23rd September: Akhaltsikhe, Georgia to Gyumri, Armenia
So, the apparently mythical marshrutka across the Armenian border direct to Gyumri does exist! This is far from a popular crossing but, nonetheless, almost every tale we could find online or person we’ve spoken to this week who has tried has failed to get a ride on this minibus. Well, not only are we on it but, thanks again to our Armenian hotel owners, we were picked up by it outside the hotel!
Mist filled the Mtkvari valley and wispy clouds licked at the mountains in the early morning light. We kept climbing towards Akhalkalaki, a moderately sized town just over halfway to the border. At this point, we unloaded tomatoes brought on by a jovial woman further down the valley. It seemed like very little would grow here.
Yet still we steadily climbed in this battered old Ford Transit. Two other passengers, some nappies (picked up from Akhalkalaki) and a few bags of shopping. The landscape was desolate and steppe-like. The air of the van grew cold, and we regretted only having 2 layers on us. It must be bitter here in winter. At Ninotsminda, amongst the grass-roofed huts we had to stop for some engine troubles. By this point, we were over 2,000 metres up and this felt like a proper frontier.
The climatic variation in Georgia – a relatively small country – is startling. We are further south here than subtropical Batumi, yet, mainly due to altitude, you could’ve convinced me we were in northern Kazakhstan.
Seemingly from nowhere, significant infrastructure appeared. This was Baku-Tbilisi-Kars railway and its massive, empty shunting and gauge switching yard. Wikipedia tells me that this line was opened in 2017 to provide a connection between Turkey and Azerbaijan, bypassing the previous route through Armenia which was abandoned due to war. However, it has wider implications for Asia-to-Europe freight and, once again, goes someway to explaining the EU’s faux-overtures to Georgia. When utilising the train ferries of the Caspian, cargo can reach Turkey overland from China through just 3 countries – Kazakhstan, Azerbaijan, and Georgia – negating the need to travel through either Russia or Iran.
Another country with EU ambitions is Armenia and its northern border was the point we’d now reached. However, entry wouldn’t be that straightforward – both for us into the country and Armenia into the European bloc. We had to answer a few questions on why we’d been to Azerbaijan, what we were doing in Armenia afterwards, and provide addresses and contact details for every night we were going to be in the country. Simple busting of balls really and exactly as we’d expected. Anyhow, we were in. Country number 4!

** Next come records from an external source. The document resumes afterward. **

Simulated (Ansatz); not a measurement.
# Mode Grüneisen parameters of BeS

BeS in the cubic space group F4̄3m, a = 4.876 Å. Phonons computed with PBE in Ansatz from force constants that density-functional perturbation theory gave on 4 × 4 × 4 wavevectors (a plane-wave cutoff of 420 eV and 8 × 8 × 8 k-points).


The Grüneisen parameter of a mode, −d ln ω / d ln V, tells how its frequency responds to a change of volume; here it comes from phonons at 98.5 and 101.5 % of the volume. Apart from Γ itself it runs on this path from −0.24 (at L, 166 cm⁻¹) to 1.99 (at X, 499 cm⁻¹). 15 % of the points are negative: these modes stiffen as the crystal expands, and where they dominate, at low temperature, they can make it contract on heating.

Before 11am, Gyumri loomed down the escarpment. The outskirts were rough and potholed, lined with abandoned industry, and seemingly overflowing with endless deep brown puddles. We weren’t too sure where to get out, but eventually settled on the main road somewhere near the centre. We think we were overcharged but were in no place to argue and for about £12 each to travel for 4 hours and cross a border, we didn’t mind too much. Thankfully, we soon found some lovely walkable streets and a cafe to have tea, coffee, and some waffles. Gyumri is actually a fascinating place – much more on that tomorrow. One immediate thing which jumps out is the unique black and orange colour schemes on many buildings, especially churches, that results from locally quarried rock. My personal highlight though was watching street dogs line up to use the communal water fountains!
We were able to check in early, and have a nap, before being back out to wander the centre in search of dinner. The place we stumbled in to had a great selection of mushrooms on buckwheat, lentil pilaf with dried fruits, mixed veg stew, chickpea fritters, and tolma. Finally, some amazing new flavours!
This evening, for the first time on this trip, I found a football match to go to. SC Shirak were home to Alashkert in the Armenian Premier League. Entry was free but unfortunately there was no escape from the all-pervasive ‘Freed From Desire’, even at the oldest ground in Armenia! I estimate there were approximately 500-600, almost entirely male, fans in attendance who were for the most part drowned out by roosting birds in the park next door. One notable element of fan culture was the constant eating of sunflower seeds and discarding of the shells. Once the sun disappeared behind the Mother Armenia statue, I was glad of the four layers I had. We’re still at 1,500 metres elevation here and the temperature drops quickly in the evenings.
Unfortunately, the game was a drab affair. I’d put the standard somewhere equivalent to 8th or 9th tier football in England. I don’t say that disparagingly, as that’s the level of football I attend and enjoy week in, week out. Things did liven up for the final stages though as a 74th minute red card was given to the visitors, awarded after VAR (!) review. It took me a good while to work out why the ref had come over to the touchline. Imagine VAR in the Isthmian South Central Division and you’d be close to the mark. Still, aside from one decent free kick effort, neither goalkeeper was troubled.